Amy Griffin, the Soft-Power Sorceress of Women’s Soccer
(Or: How One American VC Turned FIFA’s Dysfunction into a Global Branding Coup)

By the time Amy Griffin was named to FIFA’s newly-minted “Global Board for Women’s Football” last month, most of the planet was busy doom-scrolling about glaciers, bond yields, and whichever Kardashian just filed for intergalactic divorce. Yet in a windowless Zurich conference room—where the coffee tastes like regret and the Wi-Fi password is still “Sepp4Ever”—the former US goalkeeper quietly signed documents that will affect how roughly 1.9 billion women and girls watch, play, and monetize the game over the next decade. Not bad for someone whose last professional clean sheet came in 1995, when the Yugo-bloc was still a thing and dial-up sounded like a fax machine giving birth.

Griffin’s résumé reads like a satire of late-capitalist reinvention. First she guarded the net for the USWNT; then she guarded capital for the 1%, joining blue-chip venture firm Maveron, where she helped birth billion-dollar unicorns like Allbirds—because nothing says “saving the planet” like selling $110 wool sneakers to people who already own 47 pairs. Somewhere between term sheets and carbon offsets, Griffin noticed that women’s soccer had all the commercial sex appeal of a damp Tuesday in Stoke. So she did what any self-respecting disruptor would do: she weaponized nostalgia, nostalgia being the only growth stock that never crashes.

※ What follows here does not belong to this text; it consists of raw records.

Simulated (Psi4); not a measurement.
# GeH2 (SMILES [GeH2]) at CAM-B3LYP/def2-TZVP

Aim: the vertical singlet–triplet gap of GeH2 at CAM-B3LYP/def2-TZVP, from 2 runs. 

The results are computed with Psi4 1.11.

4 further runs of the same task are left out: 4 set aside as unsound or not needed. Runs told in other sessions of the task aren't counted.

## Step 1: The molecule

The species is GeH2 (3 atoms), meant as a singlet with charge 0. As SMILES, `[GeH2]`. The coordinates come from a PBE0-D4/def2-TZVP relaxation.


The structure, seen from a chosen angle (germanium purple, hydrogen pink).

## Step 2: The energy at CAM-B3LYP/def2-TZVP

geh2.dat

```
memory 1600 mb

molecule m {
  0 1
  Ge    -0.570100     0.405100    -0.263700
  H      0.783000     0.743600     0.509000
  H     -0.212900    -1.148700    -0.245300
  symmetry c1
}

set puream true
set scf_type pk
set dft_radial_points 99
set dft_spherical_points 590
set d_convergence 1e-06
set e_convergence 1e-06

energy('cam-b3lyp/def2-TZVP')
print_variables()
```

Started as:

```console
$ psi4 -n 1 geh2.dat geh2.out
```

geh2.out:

Enter “Togethxr”, the media company Griffin co-founded with fellow Olympians Alex Morgan, Sue Bird, and Chloe Kim. The name looks like a cat walked across the keyboard, but the mission is ruthlessly pragmatic: colonize female attention spans before TikTok finishes eating them. In 18 months the venture has landed deals on every continent except Antarctica—though rumor has it penguins are demanding equal pay for ice choreography. Meanwhile Griffin has leveraged her VC Rolodex to funnel cash into NWSL franchises, European academies, and a Lagos girls’ league that now streams on YouTube in 4K, provided the local grid hasn’t been devoured by generator-hungry crypto miners.

The international significance? FIFA projects women’s soccer revenues to hit $1 billion by 2031; Griffin’s fingerprints are on roughly half the spreadsheets. She’s essentially exporting the US collegiate-scholarship-industrial complex to places where “Title IX” still sounds like a Bond villain. In Brazil that means partnering with Nubank to create micro-equity stakes in teenage phenoms—football’s answer to indentured IPOs. In Saudi Arabia it means “Vision 2030” billboards featuring hijab-clad freestylers kicking balls past holograms of previously invisible women. The irony, of course, is that the same petrodollars underwriting these glossy campaigns also subsidized the yacht where Gianni Infantino toasted the World Cup’s move to November, proving once again that sportswashing is just laundering with shin guards.

Griffin’s defenders insist she’s merely playing the long game—using FIFA’s bloated bureaucracy as a Trojan horse for actual gender equity. Critics counter that she’s midwifing a pink-washed form of neo-colonialism, complete with NFTs of Marta’s left foot. Both camps miss the darker punchline: in a world where Saudi Aramco and Nike now share board members, the line between liberation and leveraged buyout is thinner than VAR’s threshold for “clear and obvious.” Griffin just happens to be fluent in both languages.

And so the planet spins. While COP delegates argue over carbon credits, Griffin’s latest fund quietly closes at $125 million, enough to plant 50,000 pitches—or one really nice pitch in Silicon Valley with artisanal turf. Somewhere in rural India, a 12-year-old striker named Aarushi streams a Togethxr drill on a cracked Xiaomi, dreaming of Barcelona. She doesn’t know her future jersey will be stitched by the same supply chain that stitches the men’s, but she does know who’s paying for the Wi-Fi. That, in 2023, is what passes for progress: a former goalkeeper now guarding the global net, letting some shots through because the algorithm says engagement is king.

Final whistle: Amy Griffin isn’t saving women’s soccer; she’s securitizing it. And in a world where everything—from glaciers to goalposts—is being sliced into tradeable assets, that might still be the most honest rescue plan we’ve got.